Oxford: University expert slams Budget’s contradictory announcements on corporation tax
Michael Devereux, director of the Oxford University centre for business taxation, said the Budget announcement on corporation tax contradicts the chancellor’s aim to attract more business to the UK.
He commented: “In his Budget speech, the chancellor said he would deliver a low-tax regime that would attract the multinational businesses we want to see in Britain. But he then went on to announce changes to corporation tax which would raise £9 billion in extra revenue for the Exchequer.
“The two most significant elements announced were a restriction on the deductibility of interest payments, and a restriction on the use of past losses to offset against current profit.
“Both of these are arbitrary changes to the definition of taxable profit. Neither is justified by any rational change to a more principled tax regime. They are offset mainly by a one-percentage-point reduction in the tax rate to take effect only in 2020.
“The tax system in the UK and many other countries has a bias towards the use of debt finance. This bias can be exploited by multinational companies to shift their profits out of countries with high tax rates. But the solution to this problem should be to equalise the treatment of investment financed by debt and equity. Simply introducing an arbitrary restriction on relief for interest payments does not remotely achieve this.
“The chancellor announced a restriction on the use of past losses to offset against current taxable profit. The UK has always maintained the principle that losses should be available to offset against profit – losses can be carried forward without limit to set against subsequent profit.

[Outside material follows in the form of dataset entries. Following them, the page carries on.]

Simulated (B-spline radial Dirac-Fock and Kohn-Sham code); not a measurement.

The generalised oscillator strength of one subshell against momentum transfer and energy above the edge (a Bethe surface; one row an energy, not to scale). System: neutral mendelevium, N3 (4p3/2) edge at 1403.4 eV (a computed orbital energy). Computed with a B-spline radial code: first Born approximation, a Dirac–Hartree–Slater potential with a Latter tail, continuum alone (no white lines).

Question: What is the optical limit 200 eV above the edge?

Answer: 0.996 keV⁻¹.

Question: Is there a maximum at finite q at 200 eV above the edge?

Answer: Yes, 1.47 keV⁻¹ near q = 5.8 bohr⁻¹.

“This principle was first eroded in 2015 for banks. It has now been significantly attacked by restricting the use of past losses to 50% of current profit for most companies, and only 25% of current profit for banks.
“The only possible rationale for such a change is to raise additional revenue from taxes on corporate profit. The reform flies in the face of economic principles by deterring risky investment, and also contradicts the chancellor’s aim to attracting more business to the UK.”